Setting Yourself up for Retirement
Whether you’re 21 or 60, it’s important to know whether you are saving enough for your retirement. There is no time like the present to ensure you are allocating enough funds for your retirement account. With folks routinely living into their 80s and 90s, it’s more important than ever to ensure your money lasts your lifetime.
Millennials have the advantage of having time on their side. They can benefit from compounding and the long-term trends that can make a real difference over the course of several decades. But it’s never too late to improve your savings plan and your retirement prospects.
In this article we’ll answer the question, “How much money do I need to retire?” and more.
When Do People Retire?
According to Gallup, the percentage of Americans who expect to retire at age 66 or older has risen dramatically, from 21% in 2002 to 41% in 2018. People expect to live and work longer than ever, so it’s never been more important to know when to stop working and how to carefully plan for the big event.
For persons born in 1960 or later, the Social Security full retirement age is 67. You will receive 70% of your monthly benefit if you retire at age 62, and 86.7% at age 65. However, you’ll get the maximum monthly benefit if you wait until age 70. These milestones might be an important consideration if your Social Security benefit will be a sizable portion of your retirement income.

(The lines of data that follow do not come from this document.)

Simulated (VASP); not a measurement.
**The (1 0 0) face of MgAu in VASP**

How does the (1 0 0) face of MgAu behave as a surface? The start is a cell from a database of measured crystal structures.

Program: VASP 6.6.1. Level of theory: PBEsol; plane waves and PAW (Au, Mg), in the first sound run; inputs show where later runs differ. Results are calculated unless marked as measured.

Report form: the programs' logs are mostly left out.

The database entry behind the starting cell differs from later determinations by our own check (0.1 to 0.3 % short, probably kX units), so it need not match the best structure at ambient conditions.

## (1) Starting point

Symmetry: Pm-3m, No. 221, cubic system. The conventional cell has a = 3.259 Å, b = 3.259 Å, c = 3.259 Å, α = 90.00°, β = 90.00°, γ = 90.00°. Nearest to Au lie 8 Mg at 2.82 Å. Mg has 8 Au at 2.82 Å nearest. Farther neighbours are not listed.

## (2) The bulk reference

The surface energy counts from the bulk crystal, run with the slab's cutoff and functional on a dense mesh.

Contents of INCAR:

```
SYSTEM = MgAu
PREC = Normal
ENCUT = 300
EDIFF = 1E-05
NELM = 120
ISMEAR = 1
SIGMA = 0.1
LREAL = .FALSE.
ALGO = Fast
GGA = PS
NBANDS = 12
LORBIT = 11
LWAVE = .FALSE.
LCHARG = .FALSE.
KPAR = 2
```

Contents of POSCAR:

How Much Do You Need to Retire?
Experts often say your target annual income after retirement should be about 80% of your pre-retirement figure. That is, if you were making $100,000 a year at retirement, you’d want annual income of $80,000 in retirement. Naturally, Social Security might not get you there, which means you must supplement your resources with a retirement savings plan. The sooner you start saving for retirement, the easier it will be to attain your target.
For example, if you require $80,000 a year and think Social Security will provide about half, your retirement plan will need to supply the remaining $40,000 (assuming you don’t work during retirement). If you expect to live for 25 years following retirement, you would need $1 million in savings if you didn’t earn any return on your savings. Luckily, you can expect a return that reduces your savings target. However, you must also contend with inflation, which will eat into the value of your savings.
If you earn 4.5% on your retirement savings and inflation is 2.5%, you’ll earn a real return of 2% each year. In our example, an annuity calculator puts your retirement savings goal at $796,557. Using a future value calculator, you can figure how much to sock away each year to hit your goal. For example, if you start investing $6,000 a year for 30 years and earn a 9% annual return (the long-term return on stocks since 1926 is 10%), you will have $817,845 at retirement, more than enough to meet the example target. You can use the calculator to figure out your annual savings goal based on your age and expected annual return.
If all that seems too complicated, try using the 4% rule. Simply divide your required annual payment by 4% to get your target savings amount. In this example, a required annual income of $40,000 divided by 4% gives you a target of $1 million. That’s a little higher than the calculator amount, which means you have more breathing room if you earn less than the expected average annual return.
Which Retirement Plan Is Best?
Generally, the best retirement plan is one in which your employer can make contributions, such as a 401(k) or 403(b). With these, you can contribute up to the annual limit and your employer can provide either matching funds or a non-matching amount. Your contributions are tax-deductible and not included in your taxable income — you pay taxes when you withdraw your money later.
In 2019, you can contribute up to $19,000 to your 401(k) ($25,000 if you are 50 or older). Your employer’s contributions are limited by the total contribution cap of $56,000 (or $62,000 if you are 50 or older). You must begin taking required minimum distributions (RMDs) by age 70, unless you are still employed. If so, you can continue to contribute and postpone RMDs until you retire. RMDs are based upon the account balance and your life expectancy, as estimated by the Internal Revenue Service.
If you are a business owner or self-employed, you can open a Solo 401(k) with similar limits. With these, you can’t postpone RMDs beyond age 70, even if you continue to work.
Another good alternative is an Individual Retirement Account (IRA). In 2019, you can contribute up to $6,000 a year ($7,000 if you are 50 or older). IRAs have tax-deduction and RMD rules similar to 401(k)s. You are allowed to have a 401(k) and an IRA at the same time, but the deductibility of your IRA contributions will begin to phase out if your modified adjust gross income (MAGI) exceeds a set amount. For 2019, the phase-out begins at $64,000 for single filers and $103,000 for joint filers.
Roth versions of IRAs and 401(k)s are available. These do not provide a tax deduction for contributions, but if you follow the rules, your withdrawals are tax-free. Roth accounts have no RMDs. Traditional and Roth accounts penalize withdrawals 10% before age 65 (for Roth, the penalty applies to withdrawn earnings, not contributions). They also offer some exemptions from the early-withdrawal penalty if you use the money for certain purposes.
Conclusion
Your retirement finances are not set in stone. You have options at any age. The important point is to understand how much you will need to live on and adjust your lifestyle accordingly. Naturally, the earlier you start saving for your retirement, the better off you’ll be. You can use online calculators to figure how much you’ll need to sock away to make your retirement comfortable.
Using a tax-sheltered retirement account makes saving easy, because you postpone taxes until you retire. Make a commitment to your retirement plan now and reap the rewards in your golden years.